Having lived in Warsaw from 1991 to 2000 and witnessed the phenomenal changes that democracy brought to the streets, I should by now be rather blasé about its new museums, shops and restaurants, but my Polish blood still flows that bit quicker when I come across something as exciting as Atelier Amaro. Situated on the edge of a leafy park in central Warsaw, this restaurant made headlines last year when Michelin named it in its “rising star” category – the first in Poland to have attracted such an attribute.
Owner/chef Wojciech Modest Amaro, who comes from the south of the country, has spent time in some of Europe’s best kitchens – most notably Copenhagen’s Noma and Spain’s El Bulli – but what he never managed to do was answer the question that was often put to him: to name an outstanding Polish dish. “I could list countless excellent ingredients from my country,” he said, “many of which are used abroad, but I couldn’t come up with a dish that could hold its own against those from other nations.” This is eventually what drove Amaro to return home and to start the journey to define Polish cuisine in the 21st century.

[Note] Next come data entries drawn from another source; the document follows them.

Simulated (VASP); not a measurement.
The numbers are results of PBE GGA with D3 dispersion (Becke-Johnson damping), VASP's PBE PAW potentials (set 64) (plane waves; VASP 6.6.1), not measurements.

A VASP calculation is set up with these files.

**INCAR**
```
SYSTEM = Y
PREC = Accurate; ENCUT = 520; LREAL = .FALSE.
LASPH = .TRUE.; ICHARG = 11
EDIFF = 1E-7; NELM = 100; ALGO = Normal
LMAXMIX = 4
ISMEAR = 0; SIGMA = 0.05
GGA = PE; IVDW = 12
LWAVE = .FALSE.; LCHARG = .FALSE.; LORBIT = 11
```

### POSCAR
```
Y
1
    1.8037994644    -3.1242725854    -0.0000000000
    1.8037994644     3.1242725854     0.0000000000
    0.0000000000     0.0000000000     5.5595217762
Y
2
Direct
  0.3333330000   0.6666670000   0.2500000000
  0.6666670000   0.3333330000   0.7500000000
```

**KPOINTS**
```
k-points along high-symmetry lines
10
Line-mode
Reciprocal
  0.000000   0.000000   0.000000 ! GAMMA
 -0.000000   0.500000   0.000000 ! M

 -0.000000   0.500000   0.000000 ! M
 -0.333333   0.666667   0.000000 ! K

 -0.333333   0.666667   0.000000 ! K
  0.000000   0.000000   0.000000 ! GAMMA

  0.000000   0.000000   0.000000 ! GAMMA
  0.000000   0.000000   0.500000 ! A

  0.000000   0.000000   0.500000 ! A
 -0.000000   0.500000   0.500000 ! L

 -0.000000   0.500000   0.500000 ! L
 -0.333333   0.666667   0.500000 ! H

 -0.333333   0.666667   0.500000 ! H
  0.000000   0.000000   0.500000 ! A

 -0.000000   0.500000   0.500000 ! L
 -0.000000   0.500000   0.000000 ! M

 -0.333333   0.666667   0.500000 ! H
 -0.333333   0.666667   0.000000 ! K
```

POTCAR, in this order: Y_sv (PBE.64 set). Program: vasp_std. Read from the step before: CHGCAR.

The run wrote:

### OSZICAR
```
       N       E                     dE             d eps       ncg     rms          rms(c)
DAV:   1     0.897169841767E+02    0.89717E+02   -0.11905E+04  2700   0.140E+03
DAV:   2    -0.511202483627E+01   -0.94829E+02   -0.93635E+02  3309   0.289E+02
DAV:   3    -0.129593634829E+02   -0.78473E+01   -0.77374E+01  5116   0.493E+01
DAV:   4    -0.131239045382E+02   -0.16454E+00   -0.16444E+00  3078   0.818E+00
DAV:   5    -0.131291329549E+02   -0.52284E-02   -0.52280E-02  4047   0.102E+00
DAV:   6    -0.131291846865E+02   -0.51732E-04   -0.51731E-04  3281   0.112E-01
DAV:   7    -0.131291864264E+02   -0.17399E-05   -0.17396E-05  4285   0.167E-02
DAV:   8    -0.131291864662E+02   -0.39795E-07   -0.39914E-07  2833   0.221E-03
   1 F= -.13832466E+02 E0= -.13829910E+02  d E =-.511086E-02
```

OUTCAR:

Wars and communism inflicted so much damage on the country’s larder and interrupted the natural evolution of the kitchen to such a degree that Amaro began with a blank cuisine canvas and had to build a supply chain to produce his creations. Before opening Amaro in 2011, he spent a year and a half exploring the countryside, to build a good network of suppliers – although Mondays still see him foraging.
The menus of this 30-seat restaurant offer three, five or eight dishes, described as “Moments”. Impressions of a forest in summer will be translated into culinary flavours, with fragrant wild strawberries paired with a boletus mushroom ice cream. Winter will bring rabbit liver and foie gras parfait with a cereal crust and wild rose and pine emulsion. Working within the spirit and tradition of the Polish kitchen, Amaro serves up new ideas and untried combinations, which, while preserving the essence of the Polish table, meet the expectations of today’s sophisticated palate.
But it is not just the food that represents Poland at Atelier Amaro – the whole restaurant is a showcase of all things Polish, from the plates to the chairs and, of course, the vodkas. Dispensing with the idea of foreign wines to partner his dishes, Amaro serves a range of clear and flavoured vodkas from tiny distilleries around the country. Some are specially made for him, others he tracked down. But from the single-distillation potato vodka I tried to the smoked plum liquor, the balance with the food was pitch perfect.
I hope that Michelin’s predictions turn into a star this year, not only for chef Amaro, who has dedicated himself so entirely to his restaurant, but also for Poland. I know I am biased, but it deserves it.